April 29, 2010

RAGGED OLD FLAG


I met a couple of friends out last night for some cocktails at our local watering hole. It was fun chatting with the gals until an older gentleman set his sights on us and ruined what would have been a really fun GNO. 

Now when I say "older" I'm not talking about the boy who was a senior when you were a freshman. I'm talking about the guy who's too old to be hitting on anyone outside of the bingo halls. I've had run-ins with this guy before. He not only has a taste for a fresh catch, but thinks he's a pro angler. There is nothing worse than a coffin-dodger with an over-inflated ego!

So, we're sitting there enjoying ourselves when my friends decide to powder their noses just as Rip realizes he needs another drink. There I was, at the bar all by myself, empty bar stools to the right and left, just asking for it! Next thing I know he creeps up next to me, gives me a shove and asks, "So what are the specials tonight?" First off, ladies, let me say that this guy gives new meaning to the term "beer belly." I'd pay this guy to walk into a pub, sport a "belly up to the bar" t-shirt and hoist his stomach up onto the counter just for laughs. If someone would knock him down, I bet he'd flail like a flipped turtle. If he had to reach for a bar napkin, there'd be a lot of lonely bar napkins. You get the idea. So I responded, "Maybe you should ask the bartender," while turning my head in the opposite direction, thinking he'd get the hint that I was not interested in getting to know his distended midsection on a personal level. To my dismay, he decided to move in a little closer. Now, ladies, I am unusually protective of my personal space. My face and body language will scream "NO TRESPASSING" when I'm not interested. That's why I'm baffled when these men ignore the signs and walk all over my grass. So, I shot him a look. He then informed me that he thought I was "grumpy." And it was at this moment that I wished I had the power to make things, or people, spontaneously combust. He would have gone up like paper at a pyro convention. The second look made him stand down. 

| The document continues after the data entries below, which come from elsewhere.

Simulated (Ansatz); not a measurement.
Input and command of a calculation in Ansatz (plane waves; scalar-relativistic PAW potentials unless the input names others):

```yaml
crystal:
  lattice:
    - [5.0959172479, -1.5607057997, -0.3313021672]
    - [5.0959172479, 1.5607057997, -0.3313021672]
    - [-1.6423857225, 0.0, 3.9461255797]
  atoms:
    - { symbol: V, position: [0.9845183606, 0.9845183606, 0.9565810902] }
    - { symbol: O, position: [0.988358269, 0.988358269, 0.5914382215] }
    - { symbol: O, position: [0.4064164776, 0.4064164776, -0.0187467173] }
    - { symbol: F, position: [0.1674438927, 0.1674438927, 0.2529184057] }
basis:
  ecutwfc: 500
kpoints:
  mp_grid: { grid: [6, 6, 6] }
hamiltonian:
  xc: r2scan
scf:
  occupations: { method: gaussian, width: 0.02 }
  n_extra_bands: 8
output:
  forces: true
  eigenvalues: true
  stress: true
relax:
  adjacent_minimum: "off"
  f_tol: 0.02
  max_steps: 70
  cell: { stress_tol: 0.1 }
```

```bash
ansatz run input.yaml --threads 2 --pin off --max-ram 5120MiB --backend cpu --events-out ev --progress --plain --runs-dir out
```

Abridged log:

Someone once told me that I had "intense" eyebrows. I use them to my advantage in situations like this. I also use them to coerce my dad to wash my car. I guess they are a gift from The Big Man. Anyway! 

My friends thankfully returned and we resumed our giggle session. After a few minutes, I saw a flash of light coming from behind us. This old fart apparently had a new-aged cell phone and was snapping pics of us without our written or verbal consent. At this point, watching him go up in flames wasn't enough. First I'd like for him to be doused in some sort of flesh-eating liquid, THEN set ablaze. 

It was at this point that I realized something. All the guys I have dated, who have done things to send up a flare or signal a flag, will eventually morph into a guy just like this. They will be wobbling into bars, using the same pathetic pick-up lines, holding onto a distorted sense of which fish their beat up bodies can net. I smirked at the thought of "what's-his-nuts" ten years from now, with less hair and muscle tone, standing in that spot at that bar, surrounded by younger versions of himself slowly phasing him out. 

I turned to the has-been, smiled big and said "cheeeeeeese!"